Tiny worlds: A minimal implementation of DeepMind's Genie world model

44 points by simonpure 4 days ago

Really neat project!

Do we know if the 3B model shown in the twitter thread is saturated and we need to train a bigger one, or if it is still converging? 3B parameters seems light for this but I don’t have a good intuition!

(Nit: “Zelda Ocarina of Time” is definitely showing Zelda A Link To The Past sprites, which would make more sense as that is a top down 2d SNES game and Ocarina was a 3d N64 game)

quanto - 12 hours ago

What a great project.

What's interesting is that action tokens are learned from video. In other words, the training dataset does not include actions like "go left" and "go right"; and these actions are learned from the pixels that moved. This means that learned actions may not map exactly to the game actions available to the user. That means we (humans) cannot necessarily use this world model to play the game.
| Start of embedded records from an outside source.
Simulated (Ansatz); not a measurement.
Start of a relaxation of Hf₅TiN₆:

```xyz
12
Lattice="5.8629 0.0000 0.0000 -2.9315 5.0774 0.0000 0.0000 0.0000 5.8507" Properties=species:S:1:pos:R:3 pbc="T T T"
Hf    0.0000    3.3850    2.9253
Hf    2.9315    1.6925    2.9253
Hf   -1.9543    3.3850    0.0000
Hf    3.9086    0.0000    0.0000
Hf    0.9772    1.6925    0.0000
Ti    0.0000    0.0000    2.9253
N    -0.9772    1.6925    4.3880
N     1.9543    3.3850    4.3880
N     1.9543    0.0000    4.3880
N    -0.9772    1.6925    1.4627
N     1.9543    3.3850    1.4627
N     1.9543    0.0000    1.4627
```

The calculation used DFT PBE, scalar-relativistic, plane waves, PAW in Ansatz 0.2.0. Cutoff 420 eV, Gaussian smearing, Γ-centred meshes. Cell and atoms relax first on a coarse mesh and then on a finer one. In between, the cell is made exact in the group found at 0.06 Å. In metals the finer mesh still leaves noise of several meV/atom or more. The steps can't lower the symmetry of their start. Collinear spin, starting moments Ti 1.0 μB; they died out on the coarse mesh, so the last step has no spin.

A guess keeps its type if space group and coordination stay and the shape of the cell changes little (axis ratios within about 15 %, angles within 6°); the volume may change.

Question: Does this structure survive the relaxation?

I suspect the inferred actions probably directly correspond to human-understandable actions; and after playing with the action tokens, a reasonable human can probably guess what, say, the third action token in the dictionary corresponds to ("jump"). This is likely as game actions are sparse (in both time and action spaces) and often independent/orthogonal (in action space).

nxobject - 16 hours ago

With the caveat that I know little about the implementation of NNs (I do embedded): what it take to go from working on predicting a 2D array of RGB pixels, to predicting more general 2D arrays of structs?

It might be fun, for example, to simulate the evolution of multiple coupled discretized fields.